Shortly after camp finished, I was working on a play and reading up on the idea of the “hero’s journey,” or the monomyth. This device, developed by Joseph Campbell, is used to describe the journey a character goes through in a traditional myth. It starts with the “call to adventure” and goes through the steps they must take to complete their path.

Toward the end, there is the “refusal of the return,” when the hero completes their task and resists returning home, because their normal life cannot compare to the magic they experienced in the outside world. When I got to this step, I realised the monomyth was the perfect metaphor for summer camp.

When each session starts, campers reluctantly file through the doors and into the unknown. They are nervous, scared, and excited, and they apologise for just about everything they do. What they find, at least at this particular camp, is a warm environment where they are free to make mistakes and bold choices and to truly be themselves. They start to stand a little bit taller and take up space, and they begin to catch themselves before the word “sorry” passes their lips.

But after three weeks, they have to go back home and face everything that zapped away their self-esteem in the first place.  It’s so hard to send them back out into that big scary pond, knowing what might await them.

These teenagers are my heroes, and will continue to influence the choices I make for the rest of my life. Because even if it was only for three weeks, they took risks and pursued their dreams with their full heart and soul. And if they take one smidgen of that new-found confidence back home with them, then it was all worth it.

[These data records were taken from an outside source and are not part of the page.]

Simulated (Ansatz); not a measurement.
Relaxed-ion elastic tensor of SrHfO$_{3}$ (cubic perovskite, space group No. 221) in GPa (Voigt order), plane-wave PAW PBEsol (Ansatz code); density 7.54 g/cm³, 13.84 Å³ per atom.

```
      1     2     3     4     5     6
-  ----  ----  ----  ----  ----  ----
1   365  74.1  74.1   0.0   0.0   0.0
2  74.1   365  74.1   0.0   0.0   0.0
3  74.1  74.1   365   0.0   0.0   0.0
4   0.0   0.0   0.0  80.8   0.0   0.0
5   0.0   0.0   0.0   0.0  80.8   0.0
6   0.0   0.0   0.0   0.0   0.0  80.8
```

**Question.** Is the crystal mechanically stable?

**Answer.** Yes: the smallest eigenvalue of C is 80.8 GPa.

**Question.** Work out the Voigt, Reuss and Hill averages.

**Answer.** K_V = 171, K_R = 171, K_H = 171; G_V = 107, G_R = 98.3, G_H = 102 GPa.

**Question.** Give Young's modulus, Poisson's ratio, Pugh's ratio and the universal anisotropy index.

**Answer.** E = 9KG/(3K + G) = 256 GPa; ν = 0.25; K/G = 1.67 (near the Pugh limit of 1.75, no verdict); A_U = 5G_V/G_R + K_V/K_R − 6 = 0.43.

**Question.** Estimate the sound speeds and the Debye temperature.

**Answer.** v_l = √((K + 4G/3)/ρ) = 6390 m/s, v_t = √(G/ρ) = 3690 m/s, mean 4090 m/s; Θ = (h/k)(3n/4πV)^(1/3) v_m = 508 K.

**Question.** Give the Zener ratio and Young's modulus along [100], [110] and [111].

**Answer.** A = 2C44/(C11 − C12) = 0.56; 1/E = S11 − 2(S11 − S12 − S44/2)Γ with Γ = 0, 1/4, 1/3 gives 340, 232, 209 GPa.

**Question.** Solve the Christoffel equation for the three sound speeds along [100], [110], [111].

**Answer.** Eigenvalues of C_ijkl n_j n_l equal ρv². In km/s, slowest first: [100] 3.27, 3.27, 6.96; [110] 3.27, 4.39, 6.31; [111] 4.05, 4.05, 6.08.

So, every time I want to take a day job that might pay the bills but will prevent me from auditioning, or when I feel the urge to cringe because I didn’t quite hit that high note, I will think of them. And every time I start complaining about how difficult and stressful my life is, I will abstain. Because if these teens can face what comes at them in their every day lives, then I can certainly go into that audition room walking just a little bit taller.